Who is that professor at the board, and what does she want?

This spring I will be teaching MATH 2001:  Introduction to Discrete Mathematics.  This is our introduction to the major here at the University of Colorado, Boulder, and most students find it a wild ride after their experience in Calculus.

What do I want out of this course?  I want to impart to my students the experience and skills of a research mathematician.  This may seem like the wrong goal.  After all, our majors are mostly headed to other careers.  Is it not a little bit of hubris, near-sightedness, or perhaps even isolation-induced narcissism, that pushes me to evangelize about my profession?

I prefer to think otherwise, but there is probably some truth to that assessment of my motivations.  However, less-than-laudable motivations does not a bad goal make.  So the purpose of this post is to explain what is valuable about the skill set I aim to teach in Math 2001.

First and foremost, my goal is precision in thought and communication.   My goal is to harness and control fuzzy, associative thinking.   Associative thinking begets creativity and intuition, two extremely valuable things in mathematics, but it must always be tempered by precision and logic, or it brings us only daydreams.  I find that students usually arrive in 2001 with great creativity, but less ability to harness their creative urges to align with reality, mathematically speaking.

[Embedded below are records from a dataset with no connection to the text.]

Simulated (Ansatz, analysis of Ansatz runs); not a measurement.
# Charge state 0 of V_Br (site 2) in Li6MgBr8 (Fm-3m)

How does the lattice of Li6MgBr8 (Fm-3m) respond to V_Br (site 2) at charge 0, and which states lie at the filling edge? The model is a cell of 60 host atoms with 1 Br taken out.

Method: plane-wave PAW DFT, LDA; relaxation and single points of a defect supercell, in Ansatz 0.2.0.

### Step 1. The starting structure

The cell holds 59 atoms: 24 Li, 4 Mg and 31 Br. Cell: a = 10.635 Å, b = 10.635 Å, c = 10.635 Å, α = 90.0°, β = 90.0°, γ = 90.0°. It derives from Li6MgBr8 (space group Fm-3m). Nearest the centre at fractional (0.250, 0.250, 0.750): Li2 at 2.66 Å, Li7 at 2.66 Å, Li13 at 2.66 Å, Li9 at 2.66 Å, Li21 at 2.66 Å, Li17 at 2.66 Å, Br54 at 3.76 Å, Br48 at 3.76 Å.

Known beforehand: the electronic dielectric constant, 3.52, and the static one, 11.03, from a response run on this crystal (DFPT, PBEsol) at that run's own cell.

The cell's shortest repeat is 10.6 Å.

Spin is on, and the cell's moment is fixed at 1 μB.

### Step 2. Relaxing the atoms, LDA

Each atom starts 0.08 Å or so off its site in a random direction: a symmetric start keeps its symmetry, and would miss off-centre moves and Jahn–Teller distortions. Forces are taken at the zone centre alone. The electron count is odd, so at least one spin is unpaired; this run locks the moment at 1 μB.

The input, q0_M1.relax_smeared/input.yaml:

Phrased this way, one might expect this task to be somewhat depressing.  But there’s another way to view the dynamic, empowering symbiosis between creativity and precision.  Mathematics is not unlike art, in a very fundamental way.  Reflect for a moment on the sonnet, a very rigid poetry form, with prescribed metre, rhyme and structure.  One has a fixed total number of syllables to work with, and it is designated which of these may be given emphasis and which may not.  The first eight lines set up or describe a problem; the ninth line is a turn in tone or mood.  It is very demanding.  And yet, there are an astronomically large (although finite) number of sonnets that could be written.  And more importantly, struggling to match the form actually drives the creative process.  It is actually much more challenging to write beautiful free verse.  Mathematics is much the same.  The mathematical artist has total freedom of subject, but she must hew to the rules of logic, like the rules of sonnet form.

This symbiosis is hardly unique to mathematics.  An engineer must balance vision with the physical laws of his building materials.  A scientist must balance the resources of his laboratory with the size of his motivating questions.  But for some reason few people expect it in mathematics.

Perhaps this is because few people realize what a research mathematician does.  A mathematician proves theorems.  Theorems are logical inferences:  if A is true, then B is true.  To even imagine the statement of a theorem is a creative act, often born of long experimentation and exploration.  The creative spark of a theorem statement may be presented by natural phenomena in our world, or by computational experiment.  To prove the theorem also requires great creativity, in the form of logical arguments.  The logic isn’t creative itself:  it is simply a set of rules, like sonnet form.  The creativity is in choosing which of infinitely many possible logical inferences is the right one.  (We are a long way now from the recipe-like solutions taught in most high school calculus texts!)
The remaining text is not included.